President Trump will be in a position to get the United States out of its longest-running conflict when he meets with North Korean leader Kim Jong Un this week in Hanoi as the two are expected to sign a pact officially ending the Korean War.
Rather than straight reporting ahead of the summit, the Washington Post has used it as another sign the president is failing at one of his signature foreign policy initiatives.
“His intelligence chiefs warn that North Korea is unlikely to surrender its nuclear weapons,” Philip Rucker and Josh Dawsey of the Washington Post wrote in “’We fell in love’: Trump and Kim shower praise, stroke egos on path to nuclear negotiations.”
“His advisers fret that a breakthrough could prove elusive and that he might make an impulsive concession to score headlines. And his allies around the world worry he could get easily outmaneuvered,” the Post continued.
“Yet, President Trump is steadfast in his determination to meet face-to-face this week with Kim Jong-Un, aides say, because he has an unwavering faith in the power of the pen-pal relationship he has cultivated with the North Korean leader not only to bend the course of history, but to shape his own legacy.”
It’s all about brandishing image and none about making peace and neutralizing a key threat to American security.

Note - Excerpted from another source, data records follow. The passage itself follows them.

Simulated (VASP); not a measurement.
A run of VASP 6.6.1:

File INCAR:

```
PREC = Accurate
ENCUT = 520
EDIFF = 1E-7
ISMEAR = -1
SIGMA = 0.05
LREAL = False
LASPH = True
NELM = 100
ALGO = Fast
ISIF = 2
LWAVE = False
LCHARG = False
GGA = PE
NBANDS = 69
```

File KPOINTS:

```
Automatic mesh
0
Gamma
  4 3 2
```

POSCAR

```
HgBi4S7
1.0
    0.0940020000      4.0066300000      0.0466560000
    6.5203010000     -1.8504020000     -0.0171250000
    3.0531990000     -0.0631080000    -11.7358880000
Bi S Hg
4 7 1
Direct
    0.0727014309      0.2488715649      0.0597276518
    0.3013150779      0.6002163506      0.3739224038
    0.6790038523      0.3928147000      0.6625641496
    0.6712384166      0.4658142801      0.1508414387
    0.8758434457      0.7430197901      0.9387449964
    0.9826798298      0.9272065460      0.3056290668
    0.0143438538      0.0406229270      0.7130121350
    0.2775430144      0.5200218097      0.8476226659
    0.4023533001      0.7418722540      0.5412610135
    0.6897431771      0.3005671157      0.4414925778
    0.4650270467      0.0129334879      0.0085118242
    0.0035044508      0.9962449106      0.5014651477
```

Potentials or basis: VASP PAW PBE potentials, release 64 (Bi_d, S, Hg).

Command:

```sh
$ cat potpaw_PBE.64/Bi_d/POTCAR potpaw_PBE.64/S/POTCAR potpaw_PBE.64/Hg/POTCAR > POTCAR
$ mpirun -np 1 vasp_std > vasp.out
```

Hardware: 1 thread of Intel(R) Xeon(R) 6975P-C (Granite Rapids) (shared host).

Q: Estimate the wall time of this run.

“The two men will enter their second summit together on Wednesday as unorthodox leaders who are both distrustful of the global establishment, eager to project dominance and determined to maximize their power,” Rucker and Dawsey wrote.
“They are worlds apart – Trump is a septuagenarian mogul who fancies himself capitalism’s global progeny; Kim is a millennial strongman whose ruthless rule leaves his citizens impoverished and his adversaries off-balance.”
The two “play to each other’s ego with gushing and gratuitous adoration.” Trump “gloats about the half-dozen or so letters Kim has written him as if he were a smitten teenager in possession of valentines from a crush.”
Trump has “responded to Kim with his own mash notes, raving about how much he enjoys his company and vowing to make history together, according to White House officials who spoke on the condition of anonymity to describe private documents.”
Nothing short of full and immediate denuclearization of the Korean peninsula will be considered a success, the Post makes clear. “Although they credit Trump with forging a warmer rapport with the North Korean leadership than any other American president, experts in U.S.-North Korea relations are skeptical that the relationship will result in denuclearization or peace.”
It then quotes a President George W. Bush administration official saying “Personal chemistry between leaders is clearly important. But is that personal relationship enough to create success in the policy? We are so far apart that the notion that the friendship alone would create a North Korean decision to give up all of their nuclear weapons is very hard to imagine.”